Friday, March 12, 2010

Best Thing I Heard Today: the CSO doing David Del Tredici's "They Told Me You Had Been To Her"



"They Told Me You Had Been To Her" is a wild aria from Del Tredici's Final Alice, a one-soprano cantata based on the chaotic courtroom scene from Alice in Wonderland. Unfortunately, I can't find a sound clip online, so you're just gonna have to trust me on this. But trust me: THERE'S A THEREMIN! Also lots of loud brass playing in what sounds like completely different meters at the same time. I imagine it's a bear to conduct, so God bless Georg Solti for getting it done.

Del Tredici's an interesting guy. He's best known for his series of Alice pieces, one of which won a Pulitzer in 1980, and for helping bring tonality back to contemporary classical music. When he first abandoned 12-tone serialism to write Final Alice, he was a pretty polarizing figure among composers, many of whom viewed any deviation from atonal composition as apostasy. (Critic Kyle Gann has a nice article about that movement here.)

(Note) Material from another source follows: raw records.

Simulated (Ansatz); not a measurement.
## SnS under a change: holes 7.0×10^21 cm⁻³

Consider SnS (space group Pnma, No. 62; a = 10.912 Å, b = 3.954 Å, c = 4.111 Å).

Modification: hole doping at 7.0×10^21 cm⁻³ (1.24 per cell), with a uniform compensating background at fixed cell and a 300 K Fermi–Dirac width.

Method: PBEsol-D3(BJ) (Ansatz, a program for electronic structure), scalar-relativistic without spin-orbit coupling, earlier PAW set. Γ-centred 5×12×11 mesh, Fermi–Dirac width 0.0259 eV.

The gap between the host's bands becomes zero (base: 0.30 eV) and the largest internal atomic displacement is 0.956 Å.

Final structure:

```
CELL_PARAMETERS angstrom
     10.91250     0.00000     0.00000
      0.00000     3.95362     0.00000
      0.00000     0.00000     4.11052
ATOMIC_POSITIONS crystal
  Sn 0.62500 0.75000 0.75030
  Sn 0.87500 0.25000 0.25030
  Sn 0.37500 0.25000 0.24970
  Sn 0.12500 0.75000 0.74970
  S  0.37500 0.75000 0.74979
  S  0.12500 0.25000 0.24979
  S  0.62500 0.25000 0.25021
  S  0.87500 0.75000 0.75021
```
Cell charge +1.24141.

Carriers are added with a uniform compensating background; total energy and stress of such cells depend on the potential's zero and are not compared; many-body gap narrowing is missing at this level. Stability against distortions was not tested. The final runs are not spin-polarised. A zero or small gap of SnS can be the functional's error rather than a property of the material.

When you listen to the music, though, it makes total sense. Just think of the world conjured by Alice in Wonderland: bizarre but recognizable, full of both nonsense language and dry wit, morphing the everyday elements of Alice's subconscious into visions absurd and monstrous. Del Tredici's music is ideal text-painting. It's based on a theme that's SO tonal it's almost annoying--completely diatonic, it spends most of its time just outlining a major scale. (Catchy, though.) But then Del Tredici takes that theme and twists it beyond recognition, or throws up multiple statements of the theme that are out of phase with one another. Chaos and dissonance ensue, but all in the service of setting a scene. It's not unlike how, more than a century ago, Richard Strauss presaged serialism by using atonality to depict absurdities and monstrosities in his music. Only, in 1976, Del Tredici was moving in the opposite direction.

In this interesting Del Tredici interview, the gay composer admits that he identified with Lewis Carroll's "closeted" emotional life more than he identified with the books themselves. (Carroll secretly pined for the real-life Alice, and Del Tredici secretly pined for men.) He'd never read Alice all the way through, but something drew him to the books for inspiration. Apparently English people didn't appreciate how the Alice pieces drew attention to this aspect of Lewis Carroll's life. From the interview:

DAVID DEL TREDICI: In a wild kind of way the Alice pieces...are about being gay... In the sense that when they were done in England—this whole idea of having the love songs come out all tonal—they took great offense at my treatment of Lewis Carroll. They thought it was horrific that I let the erotic out of the bottle, or suggested that there was this whole other side to Lewis Carroll. In America we don't care. It's not really our book. Somehow it was more proprietary in England. I was amazed by this different aspect. My settings are also very emotional, which is not really the way the book is commonly perceived.

FRANK J. OTERI: In a weird way tonality at that point in time was the musical language that dare not speak its name.

DAVID DEL TREDICI: [laughs] I like that. That's exactly right. Great.


Now there's a thesis waiting to be written! Anyway, Final Alice is still in print and available through MY local library system, at least. Mr. Del Tredici's Myspace is musically underwhelming, though he does list as influences "Lots of Gay Poets" and "All things that have to do with leather." So there's that.